Looking at the crafting side of the equation, Rick recalls that he always built something during his childhood. Model airplanes and ships were a favorite pastime, as were elaborate Rube-Goldberg-style cardboard constructions, depositing a coin in a bank in the most complicated way possible. Later, the high school carpentry workshop proved particularly rewarding and sparked a lifelong interest in wood and its properties.

Rick eventually had to sell that first harp during one of those inevitable lean times that any practicing musician is subject to, but thus created an opportunity to build a new harp, which would hopefully sound even better than the first. During the early period of his career, he would build one or two harps at a time and then ponder what he could change to improve the sound. In the early years, the goal was not to earn a living, but to learn a trade and discover the mysteries of an instrument.

In 1977 Rick moved to Ann Harbor Michigan, where he worked as an industrial electrician in the automotive industry. Most of his free time was spent making harps. “I lived near the Stearns Instrument Museum and the curator would let me into the back rooms to see the old harps in his collections. They were important historical instruments: there was an old Morley harp and a very old copy of the Queen Mary harp. – but they had collapsed and were lying in pieces on the shelves, waiting for some time in the future when they could be restored. This was an amazing opportunity for me because I was able to see the inside! I took a lot of measurements and watched the way they were sculpted and they braced the tops. It was a great foundation for my future education. “

Four years later, Rick, now married, moved to Denver, Colorado, where he has lived ever since. He established a pattern of part-time work, performing in the city and building harps. In the late 1980s, a music retailer suggested that there was a niche available in the small harp market, so Rick designed a 22-string instrument, which proved very successful. Over the years, he has built and sold over 700 of these affordable harps, yet the greatest harps have remained his true passion.

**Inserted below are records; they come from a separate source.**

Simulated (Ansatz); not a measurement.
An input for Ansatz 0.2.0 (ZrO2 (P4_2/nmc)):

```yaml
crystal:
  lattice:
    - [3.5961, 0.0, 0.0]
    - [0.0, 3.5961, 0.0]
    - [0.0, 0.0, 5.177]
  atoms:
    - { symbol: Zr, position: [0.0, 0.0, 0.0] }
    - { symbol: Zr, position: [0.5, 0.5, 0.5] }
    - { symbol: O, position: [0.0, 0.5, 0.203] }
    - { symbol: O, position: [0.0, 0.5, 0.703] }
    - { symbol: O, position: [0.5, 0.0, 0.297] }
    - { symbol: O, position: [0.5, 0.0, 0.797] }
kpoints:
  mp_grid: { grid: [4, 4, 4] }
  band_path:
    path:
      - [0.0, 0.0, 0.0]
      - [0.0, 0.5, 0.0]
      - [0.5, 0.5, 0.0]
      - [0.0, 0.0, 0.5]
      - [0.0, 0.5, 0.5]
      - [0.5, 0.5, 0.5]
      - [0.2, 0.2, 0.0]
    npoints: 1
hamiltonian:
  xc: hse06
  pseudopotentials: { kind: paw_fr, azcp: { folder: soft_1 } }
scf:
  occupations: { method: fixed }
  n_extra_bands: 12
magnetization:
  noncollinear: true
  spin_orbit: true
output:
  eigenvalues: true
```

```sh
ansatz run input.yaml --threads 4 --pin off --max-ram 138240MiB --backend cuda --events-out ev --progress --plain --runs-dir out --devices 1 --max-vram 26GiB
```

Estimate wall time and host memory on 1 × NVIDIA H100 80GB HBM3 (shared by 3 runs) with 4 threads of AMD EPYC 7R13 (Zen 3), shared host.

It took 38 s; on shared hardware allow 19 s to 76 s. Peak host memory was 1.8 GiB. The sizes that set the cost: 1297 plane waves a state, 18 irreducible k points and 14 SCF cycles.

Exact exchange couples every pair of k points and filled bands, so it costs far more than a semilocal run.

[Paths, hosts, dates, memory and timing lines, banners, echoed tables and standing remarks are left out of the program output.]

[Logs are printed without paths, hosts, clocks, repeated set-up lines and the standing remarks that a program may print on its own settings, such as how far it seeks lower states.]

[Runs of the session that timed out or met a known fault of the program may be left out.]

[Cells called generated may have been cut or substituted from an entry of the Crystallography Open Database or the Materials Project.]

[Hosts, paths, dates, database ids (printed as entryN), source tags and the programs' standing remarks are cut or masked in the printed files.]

He currently devotes all his attention to his design for the Merlin, a 36-string harp that Rick feels is the pinnacle of his life’s work. Designing and perfecting the Merlin required more than a decade of experimentation and hard work. “A harp is a complex puzzle whose pieces must work in complete harmony,” he explains. “If you change any item, for example the scale length of a string, all other items are affected as well. You have to keep building new harps to test your ideas. Sometimes the improvements are small, sometimes they are more. dramatic. Everything takes a lot of time and patience. “

The Merlin has a cooperated solid maple back, aviation birch plywood soundboard, and a truss rod system in the column, allowing the harp to be extra strong but not too heavy. But what really sets the Merlin apart is the unique system of struts within the instrument that are made from a synthetic material that, unlike wood, does not lose strength over the years. The struts relieve much of the enormous strain (around 1,100 pounds) that the strings put on the soundboard, allowing it to move more freely and produce a louder, richer sound.

I recently interviewed Rick to find out more about this unique harp.

Ken: Why do you use plywood instead of a solid spruce top?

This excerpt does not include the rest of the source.